Earthly Life – The Path to Eternal Life

Homily on the Widow of Nain by Metropolitan Hilarion, Chairman of the Department for External Church Relations of the Moscow Patriarchate. 

In the Holy Gospel today we heard about how our Lord Jesus Christ raised from the dead the son of a widow, who was already being carried for burial (Lk. 7:11-17). In the Epistle we heard the words of the Apostle Paul about how he was lifted up to the third heaven and heard Divine words which cannot be heard and which cannot be spoken in human language ( 2 Cor. 12:2-4).

What is the connection between these two narratives and do they even have some kind of a connection? Why did the Church decide to unite these two stories on the same day? The connection between them consists of the fact that both one and the other speaks about the experience of another world.

We don’t know what happened with the youth, who was raised by our Lord, after he died. However, we understand that when a person dies, his soul leaves his body and meets that world, the existence of which is known only by people of faith and of which people who are not religious have no knowledge and cannot even guess. The latter think that only our world exists and that it was formed at some unknown time for some unknown reason. Some say that the world came into existence as a result of some kind of “Big Bang,” and others offer different explanations and theories. Only people who believe in God understand that this world came into existence because it was created by God. In addition, only people of faith know that alongside this material world there exists also a spiritual, invisible world, for the life of which we were all created.

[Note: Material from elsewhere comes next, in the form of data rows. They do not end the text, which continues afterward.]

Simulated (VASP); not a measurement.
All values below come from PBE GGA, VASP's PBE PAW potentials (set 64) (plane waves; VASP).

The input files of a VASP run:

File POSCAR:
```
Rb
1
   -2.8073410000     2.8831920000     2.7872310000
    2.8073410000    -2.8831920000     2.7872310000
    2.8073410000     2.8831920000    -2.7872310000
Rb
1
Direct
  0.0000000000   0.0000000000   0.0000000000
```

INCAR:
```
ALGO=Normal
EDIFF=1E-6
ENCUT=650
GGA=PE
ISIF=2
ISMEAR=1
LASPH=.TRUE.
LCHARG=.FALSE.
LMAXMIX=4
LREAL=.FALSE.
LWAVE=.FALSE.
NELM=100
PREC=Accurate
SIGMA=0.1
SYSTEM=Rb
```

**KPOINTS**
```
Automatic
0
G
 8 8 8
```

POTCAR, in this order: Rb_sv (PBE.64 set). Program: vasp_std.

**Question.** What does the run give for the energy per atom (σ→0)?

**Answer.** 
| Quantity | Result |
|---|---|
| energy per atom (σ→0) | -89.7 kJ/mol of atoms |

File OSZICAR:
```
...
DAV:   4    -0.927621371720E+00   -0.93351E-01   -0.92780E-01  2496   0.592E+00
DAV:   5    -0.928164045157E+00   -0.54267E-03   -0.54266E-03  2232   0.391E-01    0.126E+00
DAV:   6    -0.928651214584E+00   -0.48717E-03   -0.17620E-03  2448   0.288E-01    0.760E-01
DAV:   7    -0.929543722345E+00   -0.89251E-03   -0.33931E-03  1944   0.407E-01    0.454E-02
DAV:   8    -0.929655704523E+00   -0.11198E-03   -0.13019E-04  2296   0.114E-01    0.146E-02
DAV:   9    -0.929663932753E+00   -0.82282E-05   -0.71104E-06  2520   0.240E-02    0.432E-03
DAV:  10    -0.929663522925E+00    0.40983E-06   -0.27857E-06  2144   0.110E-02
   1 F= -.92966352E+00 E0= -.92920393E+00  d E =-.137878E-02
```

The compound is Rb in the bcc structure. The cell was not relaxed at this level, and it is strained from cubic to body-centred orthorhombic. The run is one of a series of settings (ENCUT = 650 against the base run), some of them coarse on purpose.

Namely, our earthly existence moves towards this world. Here, we live only for a certain amount of time, but there we will live forever. Through death we pass into this eternal life. We pass from one world into the other, from the physical world into the spiritual, from the world where time flows and everything changes, to the world where time does not exist, where nothing changes and where everything stays the same for eternity. God exists both in this and in the other world. Every person is lead individually in his own way by the mystical paths of God. God settles one person here for a long time, and another person for a short time, because only God knows that hour when a person must pass into eternity.

Our entire earthly life has value if it is spent seeking eternal life. No matter how long one’s life may be, it is always only for a short time. The life of a person who dies, like the young man from Nain, at a very young age, seems unjustly short. On the other hand, the person who dies after having reached deep old age, thinks that his life has flown by as if in an instant. What is important is not how long we live, but how we lived our lives. No matter how long a person has lived in this world, his life is like a brief moment compared to the eternity which waits everyone.

While in this earthly life, do we seek and strive towards eternal life? This is the question that we must ask ourselves. When we come to church, are our minds lifted up to heaven? Do we hear words which cannot be spoken, which are impossible to speak in human language? This is what is truly significant. Will we live longer or shorter, richer or poorer, in one country or in another? None of these things are decisively significant.

If through prayer, through the Holy Mysteries (Sacraments) of the Church, especially through the Holy Eucharist, we seek the world on high, then we, like the Apostle Paul, will hear these words which cannot be spoken, then our spirits will be carried away into paradise. It is then that the Kingdom of Heaven will cease to exist for us from some kind of seemingly uncertain eschatological perspective, but as a reality of our earthly life. In the final analysis, this is why the Church exists. This is why we have Divine services in church, this is why the entire church is adorned with frescoes, why icons are hung on the walls, why choirs sing in the church, why the deacons swing the censer and the incense rises up. All of this takes place in order to incline us to prayer and so that our prayer and participation in the Holy Mysteries would take us to that same place to which was lifted up the Apostle Paul, so that we would know and understand through personal experience that another world exists, that there is another life and so that we would not fear death, knowing, that death is a passing into eternal life, that Christ is the Resurrection and the Life, that through death everyone will pass into another life, which is better, more wonderful and richer than earthly life, because waiting for us there is our Lord Jesus Christ.

This is why the Church has established that we read on the same day how the Apostle Paul was taken up to the third heaven and, in the Gospel, how the Lord raised from the dead the son of the widow of Nain. Why did the Lord raise him? Not in order for him to remain forever on the earth. We don’t know the fate of this young man, but we know that after a certain amount of time he died again – in order to enter into eternal life. The Lord raised him in order to comfort his mother, a widow, and to show the people that death is not a finality, not insurmountable, and that God has conquered death. In the final analysis, all the same, God eventually took to Himself the soul of the young man, the same as the Lord in His time will take all of our souls as well.